How Were We Over-Extended?

Stratfor seems like a good private intelligence outfit. But sometimes I just wonder about them.

Geopolitics, or the way geography shapes foreign policy regardless of era or ruler, is a useful way to look at foreign policy. So Stratfor has that going for it. But sometimes I just don't get how they get to some of their positions.

Recently, an email mentions as an aside to their main point that we over-extended ourselves for the last decade in wars in the Middle East. What does "over-extended" even mean?

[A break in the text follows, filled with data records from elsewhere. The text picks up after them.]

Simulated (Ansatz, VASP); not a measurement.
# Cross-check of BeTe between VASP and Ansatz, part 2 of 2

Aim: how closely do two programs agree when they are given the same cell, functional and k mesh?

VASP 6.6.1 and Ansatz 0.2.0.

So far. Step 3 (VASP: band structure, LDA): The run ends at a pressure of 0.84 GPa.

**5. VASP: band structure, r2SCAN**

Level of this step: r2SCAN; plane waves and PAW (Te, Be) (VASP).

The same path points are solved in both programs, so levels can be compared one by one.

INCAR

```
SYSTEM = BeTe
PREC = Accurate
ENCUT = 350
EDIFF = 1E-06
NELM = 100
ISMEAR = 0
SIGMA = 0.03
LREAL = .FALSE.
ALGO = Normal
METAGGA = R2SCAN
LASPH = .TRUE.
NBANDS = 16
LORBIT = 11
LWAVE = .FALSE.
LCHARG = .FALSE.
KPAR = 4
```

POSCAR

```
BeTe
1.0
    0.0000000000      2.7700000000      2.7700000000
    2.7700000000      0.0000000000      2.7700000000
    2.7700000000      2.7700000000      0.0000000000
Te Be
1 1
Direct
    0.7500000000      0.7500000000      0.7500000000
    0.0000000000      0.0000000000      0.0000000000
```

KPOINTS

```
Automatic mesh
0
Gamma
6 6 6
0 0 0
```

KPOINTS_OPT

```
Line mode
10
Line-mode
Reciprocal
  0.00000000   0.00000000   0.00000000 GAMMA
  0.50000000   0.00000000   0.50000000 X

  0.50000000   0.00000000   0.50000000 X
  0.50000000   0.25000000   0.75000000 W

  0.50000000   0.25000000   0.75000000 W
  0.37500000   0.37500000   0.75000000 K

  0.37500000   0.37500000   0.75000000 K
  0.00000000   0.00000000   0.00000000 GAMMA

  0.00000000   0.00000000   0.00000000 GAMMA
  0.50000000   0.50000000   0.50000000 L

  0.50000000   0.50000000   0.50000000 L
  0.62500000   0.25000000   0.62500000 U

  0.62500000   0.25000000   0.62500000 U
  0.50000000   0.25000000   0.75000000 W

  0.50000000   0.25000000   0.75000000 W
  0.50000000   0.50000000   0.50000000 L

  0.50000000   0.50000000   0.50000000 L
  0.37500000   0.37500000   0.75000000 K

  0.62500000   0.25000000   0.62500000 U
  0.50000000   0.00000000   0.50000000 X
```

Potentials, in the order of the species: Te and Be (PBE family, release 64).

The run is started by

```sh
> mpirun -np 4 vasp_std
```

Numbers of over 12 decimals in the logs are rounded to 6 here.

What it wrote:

Our Army was certainly stretched during the peak fighting years with a major war going on in Iraq and Afghanistan as a secondary theater. The surge saw us put Army troops in the field for 15 months with too little time between unit deployments (although keep in mind that for most lower ranking fighting troops, their deployment was their first even if the unit was going back into the war after perhaps only a year or just 9 months between deployments).

But winning, efforts to cope with stress, and keeping unit cohesion strong by keeping units intact for the deployments (by the much misunderstood "stop loss" that kept troops in their unit for the duration of the deployment rather than allowing them to complete their formal commitment to the Army and be discharged and sent home while the unit was fighting), kept the Army from breaking.

The Army was "unbalanced" to be sure, with all units training to fight an insurgency rather than training to fight high-intensity conventional combat. But the Army emerged combat experienced from the campaigns. This Army is outstanding.

The Navy wasn't stressed much at all. And even the Air Force got a lot of combat experience with the only real stress being on the airlift assets.

And you can't really say the wars over-extended us financially. The wars were a drop in the budget bucket. The entire cost of fighting the Iraq War was matched at the stroke of a pen with the 2009 economic stimulus law.

Is it simply that we are tired of war? By that measure, any war means we are "over-extended" if the war goes on for long. And that includes the "good" wars of Afghanistan and even World War II.

Was our leadership's focus on the wars the measure of being over-extended? Good grief. We were at war. With troops in the field. What were we supposed to focus on if not winning those wars? Hugo Chavez and his effort to wreck Venezuela? That was and is sad, but the threat was Islamist jihadi murder sprees.

And if a vast government like ours can't keep non-crucial theaters going reasonably well without the president and his cabinet paying constant close attention, why bother having vast defense and diplomatic bureaucracies?

But perhaps Stratfor is right. Maybe only issues that are on the front burner of our leaders get the attention they deserve.

Which may explain how we could win the Iraq War and find ourselves watching the country unravel as Iran undermines us there and al Qaeda rebuilds and takes cities.

Which may explain how we could be winning in Afghanistan and find ourselves about to go down the same Iraq road as our leadership fails to have a sense of urgency about defending our gains there, too.

Pray tell, what is distracting our leaders from defending our gains in Iraq and Afghanistan? Because I see nothing else of note to indicate they are overly focused on anything at all. Well other than the Israel-Palestinian issue, bizarrely enough.

Anyway. So I pay attention to Stratfor. They are good. And have a good template for analysis.

But sometimes I scratch my head at things they come up with. I'll ponder their position if it is contrary to mine. But often I still scratch my head at their conclusion.

I just don't see an over-extension in the Middle East over the last decade.